List of Functions Supported by Regular Expressions

FunctionDescription
RLIKEUsed to check if a string matches a specified regular expression pattern.
REGEXP_EXTRACTExtracts matching text from an input string (str) using a specified regular expression (regexp).
REGEXP_EXTRACT_ALLUsed to extract all substrings from a string that match a regular expression.
REGEXP_REPLACEFinds all substrings in string str that match the regular expression regexp and replaces them with the specified string rep.

Instructions

The regular expression engine used by Lakehouse is re2:

  • POSIX Character Classes: Allows the use of character classes like [[:alnum:]].
  • Backslash Sequences: Includes \d (digit), \D (non-digit), \s (whitespace), \S (non-whitespace), \w (word character), \W (non-word character), \b (word boundary), and \B (non-word boundary).
  • POSIX Wildcards: Such as . (matches any single character) and * (matches zero or more occurrences of the preceding element).
  • Unicode Support: All regular expression functions support Unicode characters.

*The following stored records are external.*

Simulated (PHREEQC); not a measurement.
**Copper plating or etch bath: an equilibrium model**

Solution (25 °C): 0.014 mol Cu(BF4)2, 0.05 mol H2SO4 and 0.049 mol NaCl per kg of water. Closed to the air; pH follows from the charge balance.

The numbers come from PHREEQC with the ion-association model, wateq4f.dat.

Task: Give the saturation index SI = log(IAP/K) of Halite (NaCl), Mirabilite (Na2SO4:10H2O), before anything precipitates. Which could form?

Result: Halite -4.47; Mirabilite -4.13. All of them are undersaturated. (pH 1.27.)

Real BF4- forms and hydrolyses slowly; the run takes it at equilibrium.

Handling Escape Characters

When using string literals in SQL statements, if they contain backslash sequences or metacharacters (such as \d, \s, *, ?), these escape characters will be automatically escaped. For example, the output of SELECT '\\' AS col; will be \. For values actually stored in the table as \\, no escaping will occur; only string literals undergo this escaping.

Therefore, when writing regular expressions that need to match these special sequences, additional escape characters need to be added. For example:

-- In string literals, backslash sequences will be automatically escaped
SELECT '\\\\' as col1, '\\' as col2;
+------+------+
| col1 | col2 |
+------+------+
| \\   | \    |
+------+------+
-- If \\ is stored in the table, there will be no automatic escaping
CREATE TABLE test_regex(col STRING);
INSERT INTO test_regex VALUES('\\');
SELECT * FROM test_regex;
+-----+
| col |
+-----+
| \\  |
+-----+

When using regular expressions for matching, it is necessary to escape strings that contain backslash sequences or metacharacters:

SELECT col, RLIKE(col, '\\\\') FROM test_regex;
+-----+---------------------+
| col | RLIKE(col, '\\\\') |
+-----+---------------------+
| \\  | TRUE                |
+-----+---------------------+

Usage of String Prefix r

To avoid manually handling escape characters when it is uncertain when they are needed, Lakehouse supports adding the r prefix to strings, indicating that escape characters in the string will not be escaped and can be directly input into the regular expression for execution. This way, users can write regular expressions as usual without worrying about SQL engine translation issues. For example:

-- Use the r prefix to match data in the table
SELECT col, RLIKE(col, r'\\') FROM test_regex;
+-----+---------------------+
| col | RLIKE(col, '\\\\') |
+-----+---------------------+
| \\  | TRUE                |
+-----+---------------------+
-- Use the r prefix to match string constants
SELECT RLIKE(r'%SystemDrive%\Users\John', r'%SystemDrive%\\Users.*') as res;
+------+
| res  |
+------+
| TRUE |
+------+
-- Regular expression matching without using the r prefix
SELECT r'%SystemDrive%\Users\John' rlike '%SystemDrive\\\\\Users.*';
+------+
| res  |
+------+
| true |
+------+

By using the r prefix, Lakehouse simplifies the use of regular expressions, making text matching and data processing more intuitive and efficient.